And define the component’s avatar property. We’ll be dynamically generating the image based on the email if the email is provided, or returning a default avatar if not. This is best done with a computed property - a type of VueJS property which can change value dynamically based on other values already in the component.

  computed: {
      avatar: function() {
          if (this.user.email) {
              return "https://www.gravatar.com/avatar/" + hash(this.user.email) + "?s=200"
          } else {
              return "../../assets/img/anime6.png";
          }
      }
  },

Our Gravatar is now displayed if an identity has an email address set (and, of course, a Gravatar avatar defined).

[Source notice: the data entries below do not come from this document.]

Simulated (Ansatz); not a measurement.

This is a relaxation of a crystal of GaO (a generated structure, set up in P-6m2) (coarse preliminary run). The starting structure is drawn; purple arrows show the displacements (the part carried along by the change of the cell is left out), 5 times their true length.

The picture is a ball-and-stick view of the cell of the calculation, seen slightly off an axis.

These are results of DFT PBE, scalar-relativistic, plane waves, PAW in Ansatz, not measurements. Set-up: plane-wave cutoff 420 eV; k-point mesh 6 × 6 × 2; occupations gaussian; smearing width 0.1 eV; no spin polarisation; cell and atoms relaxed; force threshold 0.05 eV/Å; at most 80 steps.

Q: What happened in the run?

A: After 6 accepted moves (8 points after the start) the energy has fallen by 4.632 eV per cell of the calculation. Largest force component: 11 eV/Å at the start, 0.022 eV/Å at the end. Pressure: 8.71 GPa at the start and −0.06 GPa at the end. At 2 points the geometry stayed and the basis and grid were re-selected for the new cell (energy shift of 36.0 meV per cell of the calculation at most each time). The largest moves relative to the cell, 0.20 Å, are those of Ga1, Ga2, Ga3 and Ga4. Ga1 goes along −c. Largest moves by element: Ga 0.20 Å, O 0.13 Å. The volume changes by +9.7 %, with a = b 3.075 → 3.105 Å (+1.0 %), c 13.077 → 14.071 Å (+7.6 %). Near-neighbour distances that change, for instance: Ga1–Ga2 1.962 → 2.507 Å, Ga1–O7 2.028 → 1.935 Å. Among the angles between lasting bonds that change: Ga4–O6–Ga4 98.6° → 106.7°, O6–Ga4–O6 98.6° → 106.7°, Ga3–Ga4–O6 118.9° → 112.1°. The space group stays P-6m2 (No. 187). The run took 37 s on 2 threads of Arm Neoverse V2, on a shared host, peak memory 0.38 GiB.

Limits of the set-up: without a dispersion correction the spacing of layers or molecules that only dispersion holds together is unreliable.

A user's avatar is displayed based on their email address

The full and final code for this tutorial can be found in the tutorial-identity-2 branch.

Homework

If you’d like to take this further, consider doing any of the following:

  • render all the other info as well, don’t stop at email and name.
  • make the error messages on invalid address input more verbose, explain what’s wrong. If the address is too short, say it’s too short. If it’s of the wrong prefix, maybe consider even encoding and decoding it into the current chain’s prefix. After all, addresses can be easily converted from format to format!
  • Add a green checkmark to a profile if the profile has been verified (look at the judgements property in the identity payload)
  • Add an identicon to generate a crypto-looking unique avatar from an address which doesn’t have email info attached to it.
  • Cover the edge case of hash-encoded values. You can’t display their true values, but you can let the user know they’re hashed and need an off-chain reference. Bonus points: include a hashing function on-page to check provided data against the on-chain hashes.
  • An identity can have custom fields too. In those cases, both the name of the field will be encoded, and the value. Try to cover for that edge case. If you have trouble finding such identities on-chain, power up your own development chain and play around with identities!